[PATCH net-next v1] ipv6: fix a BUG in rt6_get_pcpu_route() under PREEMPT_RT

Jiayuan Chen posted 1 patch 1 week, 2 days ago
There is a newer version of this series
net/ipv6/route.c | 13 ++++++++++++-
1 file changed, 12 insertions(+), 1 deletion(-)
[PATCH net-next v1] ipv6: fix a BUG in rt6_get_pcpu_route() under PREEMPT_RT
Posted by Jiayuan Chen 1 week, 2 days ago
On PREEMPT_RT kernels, after rt6_get_pcpu_route() returns NULL, the
current task can be preempted. Another task running on the same CPU
may then execute rt6_make_pcpu_route() and successfully install a
pcpu_rt entry. When the first task resumes execution, its cmpxchg()
in rt6_make_pcpu_route() will fail because rt6i_pcpu is no longer
NULL, triggering the BUG_ON(prev). It's easy to reproduce it by adding
mdelay() after rt6_get_pcpu_route().

Using preempt_disable/enable is not appropriate here because
ip6_rt_pcpu_alloc() may sleep.

Fix this by:
1. Adding migrate_disable/enable to ensure consistent per-cpu pointer
   access across potential preemption points.
2. Removing the BUG_ON and instead handling the race gracefully by
   freeing our allocation and returning the existing pcpu_rt when
   cmpxchg() fails.

Link: https://syzkaller.appspot.com/bug?extid=9b35e9bc0951140d13e6
Fixes: 951f788a80ff ("ipv6: fix a BUG in rt6_get_pcpu_route()")
Reported-by: syzbot+9b35e9bc0951140d13e6@syzkaller.appspotmail.com
Closes: https://lore.kernel.org/all/6918cd88.050a0220.1c914e.0045.GAE@google.com/T/
Signed-off-by: Jiayuan Chen <jiayuan.chen@linux.dev>
---
 net/ipv6/route.c | 13 ++++++++++++-
 1 file changed, 12 insertions(+), 1 deletion(-)

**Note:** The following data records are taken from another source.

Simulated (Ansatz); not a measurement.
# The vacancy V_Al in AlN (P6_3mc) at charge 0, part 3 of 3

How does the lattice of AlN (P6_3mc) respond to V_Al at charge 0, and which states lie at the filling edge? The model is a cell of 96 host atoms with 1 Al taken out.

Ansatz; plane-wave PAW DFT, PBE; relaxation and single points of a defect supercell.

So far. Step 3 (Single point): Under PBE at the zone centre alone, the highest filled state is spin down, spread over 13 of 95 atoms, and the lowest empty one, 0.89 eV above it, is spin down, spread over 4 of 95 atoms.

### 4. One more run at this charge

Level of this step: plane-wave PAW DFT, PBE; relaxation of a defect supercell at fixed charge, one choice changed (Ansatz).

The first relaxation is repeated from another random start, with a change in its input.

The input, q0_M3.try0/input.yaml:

diff --git a/net/ipv6/route.c b/net/ipv6/route.c
index aee6a10b112a..44c34baad0e4 100644
--- a/net/ipv6/route.c
+++ b/net/ipv6/route.c
@@ -1470,7 +1470,16 @@ static struct rt6_info *rt6_make_pcpu_route(struct net *net,
 
 	p = this_cpu_ptr(res->nh->rt6i_pcpu);
 	prev = cmpxchg(p, NULL, pcpu_rt);
-	BUG_ON(prev);
+	if (unlikely(prev)) {
+		/*
+		 * Another task on this CPU already installed a pcpu_rt.
+		 * This can happen on PREEMPT_RT where preemption is possible.
+		 * Free our allocation and return the existing one.
+		 */
+		dst_dev_put(&pcpu_rt->dst);
+		dst_release(&pcpu_rt->dst);
+		return prev;
+	}
 
 	if (res->f6i->fib6_destroying) {
 		struct fib6_info *from;
@@ -2299,11 +2308,13 @@ struct rt6_info *ip6_pol_route(struct net *net, struct fib6_table *table,
 	} else {
 		/* Get a percpu copy */
 		local_bh_disable();
+		migrate_disable();
 		rt = rt6_get_pcpu_route(&res);
 
 		if (!rt)
 			rt = rt6_make_pcpu_route(net, &res);
 
+		migrate_enable();
 		local_bh_enable();
 	}
 out:
-- 
2.43.0
Re: [PATCH net-next v1] ipv6: fix a BUG in rt6_get_pcpu_route() under PREEMPT_RT
Posted by Paolo Abeni 19 hours ago
On 12/9/25 1:48 PM, Jiayuan Chen wrote:
> @@ -2299,11 +2308,13 @@ struct rt6_info *ip6_pol_route(struct net *net, struct fib6_table *table,
>  	} else {
>  		/* Get a percpu copy */
>  		local_bh_disable();
> +		migrate_disable();
>  		rt = rt6_get_pcpu_route(&res);
>  
>  		if (!rt)
>  			rt = rt6_make_pcpu_route(net, &res);
>  
> +		migrate_enable();

AFAICS, this part is not needed: local_bh_disable() ensures migrating is
already disabled, if !CONFIG_PREEMPT_RT_NEEDS_BH_LOCK or preemption is
disabled, when CONFIG_PREEMPT_RT_NEEDS_BH_LOCK==y

Side note: this patch looks suitable for the 'net' tree, please change
the subj prefix accordingly in the next revision.

Cheers,

Paolo
Re: [PATCH net-next v1] ipv6: fix a BUG in rt6_get_pcpu_route() under PREEMPT_RT
Posted by Steven Rostedt 11 hours ago
On Thu, 18 Dec 2025 13:25:31 +0100
Paolo Abeni <pabeni@redhat.com> wrote:

> AFAICS, this part is not needed: local_bh_disable() ensures migrating is
> already disabled, if !CONFIG_PREEMPT_RT_NEEDS_BH_LOCK or preemption is
> disabled, when CONFIG_PREEMPT_RT_NEEDS_BH_LOCK==y

As the code has this:

	/* First entry of a task into a BH disabled section? */
	if (!current->softirq_disable_cnt) {
		if (preemptible()) {
			if (IS_ENABLED(CONFIG_PREEMPT_RT_NEEDS_BH_LOCK))
				local_lock(&softirq_ctrl.lock);
			else
				migrate_disable();

			/* Required to meet the RCU bottomhalf requirements. */
			rcu_read_lock();
		} else {
			DEBUG_LOCKS_WARN_ON(this_cpu_read(softirq_ctrl.cnt));
		}
	}

It looks as though migration will always be disabled (local_lock() also
disables migration). It will warn if preemption is disabled.

But yeah, the added migrate_disable() is not needed.

-- Steve